Ukraine Deserves A Break

The Twisted History of The Eastern Front

I wouldn’t dare try to explain what is going on in modern-day Ukraine when the guys (and gal) over at Zero Blog Thirty have a skill set and bandwidth that nobody else in this company has when it comes to talking about war. 

But I know a little bit about history, and words like “Kiev” (before "Kyiv" was used) and “Dnieper River” ring a loud bell with history guys.  So as we wait to see what is going to transpire in this region over the next couple of days maybe we can pass the time by remembering what happened in that part of Europe 80 years ago.

And for the sake of this blog, I hope someone just read "Europe 80 years ago", but still had no fucking clue what I could be referring to... Because that historically ignorant reader (and I am not throwing stones) is about to learn about Ukraine's involvement in a little thing called World War II when they were in the middle of a tug-of-war between two madmen.

I am going to move quickly, and I am going to oversimplify, and I am going to only talk about what was called the Eastern Front because if I move slow, don't simplify, and try to cover all fronts of WWII, I will never get through this fucking blog.

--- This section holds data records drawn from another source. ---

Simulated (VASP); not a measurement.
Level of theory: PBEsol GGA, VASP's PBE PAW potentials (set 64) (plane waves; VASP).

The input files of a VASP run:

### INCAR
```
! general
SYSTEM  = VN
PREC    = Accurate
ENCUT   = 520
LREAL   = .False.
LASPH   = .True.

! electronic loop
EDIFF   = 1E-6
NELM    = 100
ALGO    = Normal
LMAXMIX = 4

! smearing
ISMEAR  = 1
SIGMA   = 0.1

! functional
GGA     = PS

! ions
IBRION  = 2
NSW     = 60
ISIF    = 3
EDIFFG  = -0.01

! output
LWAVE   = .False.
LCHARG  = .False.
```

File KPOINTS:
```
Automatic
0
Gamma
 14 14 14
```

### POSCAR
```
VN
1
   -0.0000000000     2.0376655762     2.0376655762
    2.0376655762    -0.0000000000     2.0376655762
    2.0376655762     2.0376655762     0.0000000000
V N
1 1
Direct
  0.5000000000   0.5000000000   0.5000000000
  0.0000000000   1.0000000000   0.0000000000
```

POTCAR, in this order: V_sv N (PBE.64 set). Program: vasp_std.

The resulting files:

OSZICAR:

You are seeing enough maps of Europe this week, but I want you to envision one more... The map of where exactly Germany was in relation to the rest of the world before they started World War II with their invasion of Poland on September 1, 1939.

Bettmann. Getty Images.

I know it looks like I drew this on the back of a napkin, but it's the best map I could find.  And once you locate Germany, I think it gives a proper perspective of just how much the Germans had to potentially conquer after Hitler essentially challenged the rest of the globe to a fistfight.

He had to go West into Belgium, Switzerland, France, and eventually England… The Western Front.

And he also had to go East into Poland, Czechoslavakia, Austria, and eventually Soviet Russia… The Eastern Front.

(There was also the Pacific Theatre but it's not on the map and I won't be talking about it today.)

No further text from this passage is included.